The non-conference season offered few answers except that the team was capable of competing … sometimes. The offense seemed to come naturally, thanks to three outstanding talents: the human mismatch, third-year Matt Corning; the two-way playmaker, second-year Jake Pancratz; and the do-it-all, do-it-anywhere fourth-year Nate Hainje.
But good teams showed that the trio could only do so much. The Maroons’ rebounding and defensive performances varied wildly—an issue both in their physicality and mentality—as did their results. There was promise, but the men weren’t going to be given anything. They had to earn their big wins.
As many of the team’s players will say, the 7–5 start to the season lowered their expectations, particularly the conference-opening, 26-point loss at Wash U.
So it required the team to look backward, rather than forward. Looking at the big picture, their chances of getting an at-large bid were slim. But there was a lesson to be learned from the 2006–2007 squad: how to compete in every game, whether the opponent is bigger or smaller, faster or stronger.
That team was unique in its backwardness. The undersized posts could shoot the three, and the oversized guards could post up. The particulars were different this season, but the general versatility was just as valuable.

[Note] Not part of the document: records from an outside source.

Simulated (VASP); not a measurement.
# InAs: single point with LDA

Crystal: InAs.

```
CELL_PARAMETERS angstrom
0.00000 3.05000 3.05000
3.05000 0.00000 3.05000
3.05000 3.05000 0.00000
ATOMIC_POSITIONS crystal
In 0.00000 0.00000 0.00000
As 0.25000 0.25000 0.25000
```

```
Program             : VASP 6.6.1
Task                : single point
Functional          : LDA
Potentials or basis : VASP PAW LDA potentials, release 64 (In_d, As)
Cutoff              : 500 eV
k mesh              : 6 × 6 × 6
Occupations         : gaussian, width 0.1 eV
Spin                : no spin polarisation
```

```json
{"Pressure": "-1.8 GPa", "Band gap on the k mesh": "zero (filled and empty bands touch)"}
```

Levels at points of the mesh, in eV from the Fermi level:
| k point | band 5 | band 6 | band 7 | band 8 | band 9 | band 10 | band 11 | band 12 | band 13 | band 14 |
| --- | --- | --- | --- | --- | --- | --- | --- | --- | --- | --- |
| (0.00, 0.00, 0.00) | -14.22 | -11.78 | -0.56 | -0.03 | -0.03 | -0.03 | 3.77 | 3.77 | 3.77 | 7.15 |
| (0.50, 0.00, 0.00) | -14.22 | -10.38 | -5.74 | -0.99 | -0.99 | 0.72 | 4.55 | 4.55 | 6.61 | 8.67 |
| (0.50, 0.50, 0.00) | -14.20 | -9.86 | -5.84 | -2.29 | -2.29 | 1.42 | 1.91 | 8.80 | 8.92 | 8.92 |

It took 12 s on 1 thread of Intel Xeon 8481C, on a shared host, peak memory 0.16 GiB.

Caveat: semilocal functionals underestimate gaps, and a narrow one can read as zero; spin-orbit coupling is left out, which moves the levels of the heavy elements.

Soon, third-year Adam Machones and second-year John Kinsella were just as foundational as the top three. Blocked by talented guards in the past, they were relied on to provide a combined 20 points and 10 boards by the end of the season. Fourth-year big man Tim Reynolds provided consistency in his first healthy season, taking the pressure off third-year Tom Watson and allowing him to play up to his size.
Each player, down the line, elevated his game to establish his new role. It was an earned identity individually and for the squad as a whole.
As the UAA beat up on each other, the men kept themselves in postseason range. They were never in danger of being out of the race, even as losses seemed to be confirmations that they were a second-tier team.
So it was only appropriate that the doubts would creep up again, in the opening minutes on Saturday. Wash U’s Troy Ruths seemed nearly unstoppable, and the Maroons couldn’t keep up. It showed just how mortal the Maroons are compared to some opponents.
But then the answer came in Machones, who slowed the onslaught and then hit the big shots to turn the game in Chicago’s favor. With every big play he made, one of his teammates would step up in turn. It was a microcosm of what has made the Maroons so great this season.
In many ways, the men’s team is opposite from the women’s. Instead of trying to achieve their limitless potential, they have been trying to surpass more modest capabilities. Rather than pound teams into the ground with a deep-but-complementary bench, the men have overwhelmed foes with a squad shallow in numbers but willing to share the burden.
Two different paths, both a little circuitous, yet both incredibly impressive.
Those of us who have watched recent tournament teams in basketball, soccer, and softball know how quickly the postseason can be pulled out from underneath a team. Both the men and the women face tough brackets on the road.
Nothing is guaranteed.
But perhaps that will play exactly into the Maroons’ hands.